1
$\begingroup$

Observation:

  1. Sigma summation is iterative form of binary plus.
  2. Pi-capital product is iterative form of multiplication.
  3. Lattice supremum is iterative form binary meet.
  4. Lattice infinum is iterative form binary join.
  5. Existential and universal quatifiers are lattice supremum and infinum.
  6. Integral is summation "in the limit".

Does any quantifier have associated binary operation; for example what generalized quantifiers like "more than 5" corresponds to? Positive answer to this question would hint to binary operation corresponding to the limit quantifier -- essentially we are looking into where sequence "majority" leads to.

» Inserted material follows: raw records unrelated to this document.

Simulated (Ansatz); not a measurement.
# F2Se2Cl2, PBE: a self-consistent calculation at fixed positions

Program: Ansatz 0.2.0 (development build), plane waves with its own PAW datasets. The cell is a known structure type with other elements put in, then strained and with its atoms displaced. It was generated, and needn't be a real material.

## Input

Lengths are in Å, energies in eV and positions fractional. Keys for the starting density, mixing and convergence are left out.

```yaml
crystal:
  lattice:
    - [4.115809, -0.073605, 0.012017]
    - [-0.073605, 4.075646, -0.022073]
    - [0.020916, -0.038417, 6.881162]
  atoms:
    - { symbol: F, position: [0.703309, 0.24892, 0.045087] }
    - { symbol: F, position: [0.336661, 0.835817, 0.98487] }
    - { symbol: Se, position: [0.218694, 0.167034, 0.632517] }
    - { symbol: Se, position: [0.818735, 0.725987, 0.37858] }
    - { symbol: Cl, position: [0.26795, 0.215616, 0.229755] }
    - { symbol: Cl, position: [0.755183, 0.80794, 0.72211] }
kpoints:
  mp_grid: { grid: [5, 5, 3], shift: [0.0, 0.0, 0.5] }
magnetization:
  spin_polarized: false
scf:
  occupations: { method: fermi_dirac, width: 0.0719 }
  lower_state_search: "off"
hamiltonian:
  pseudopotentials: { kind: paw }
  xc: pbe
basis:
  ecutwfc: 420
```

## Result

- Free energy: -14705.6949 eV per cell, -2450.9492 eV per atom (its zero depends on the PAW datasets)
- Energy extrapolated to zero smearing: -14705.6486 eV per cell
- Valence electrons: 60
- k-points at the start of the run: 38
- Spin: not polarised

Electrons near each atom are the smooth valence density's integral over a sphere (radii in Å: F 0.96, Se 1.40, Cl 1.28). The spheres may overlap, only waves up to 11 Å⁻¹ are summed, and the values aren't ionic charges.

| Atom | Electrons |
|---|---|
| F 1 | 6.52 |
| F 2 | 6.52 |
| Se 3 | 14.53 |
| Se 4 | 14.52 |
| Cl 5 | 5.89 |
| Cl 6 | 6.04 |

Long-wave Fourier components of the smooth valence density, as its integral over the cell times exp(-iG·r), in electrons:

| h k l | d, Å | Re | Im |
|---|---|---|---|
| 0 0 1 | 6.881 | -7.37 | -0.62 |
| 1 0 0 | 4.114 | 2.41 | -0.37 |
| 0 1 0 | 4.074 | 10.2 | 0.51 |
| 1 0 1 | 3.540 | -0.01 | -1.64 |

Likewise, what might be a binary operation corresponding to lambda abstraction? Having associated binary operation greatly facilitates intuition behind quantifier; it can be thought of as just repetitive application of binary operation.

  • 0
    $\forall$ is basically a big conjunction, and $\exists$ is basically a big disjunction. Lambda abstraction can be thought of as a kind of $\forall$.2012-06-14
  • 0
    Do I interpret you right when I suspect that when you say "any quantifier" you mean "every variable binder"? If so I think the finitary companion to a lambda abstraction would be the union operator for functions with disjoint domains.2012-06-14
  • 0
    Every variable binder would be too stringent, because there are many more binders than binary operations. For one thing, what properties do we expect from quantifier concept (in addition to variable binding)? Regarding union operator, can you please complete expression $ \lambda x . f(x) = $2012-06-14
  • 0
    @TegiriNenashi: Personally I only use the word "quantifier" for $\forall$ and $\exists$, but it seems like you're more liberal than that. It's your question, however, so it's your right and duty to define your terms. You can't just ask us to define what it is you meant.2012-06-14
  • 0
    @HenningMakholm: Can you please write something similar to $ \forall x P(x) = P(1) \wedge P(2) \wedge ...$ for lambda expression?2012-06-14
  • 0
    @Zhen: can you please be more specific? Then, what does your answer mean from duality perspective?2012-06-14
  • 3
    @TegiriNenashi: It would be something like $$\lambda x.x+2 = \{0\mapsto 2\}\uplus\{1 \mapsto 3\}\uplus \{2 \mapsto 4\}\uplus \cdots$$2012-06-14
  • 0
    @TegiriNenashi: Lambda abstraction doesn't really fit into your framework, as it operates on _terms_, not _formulae_.2012-06-14

0 Answers 0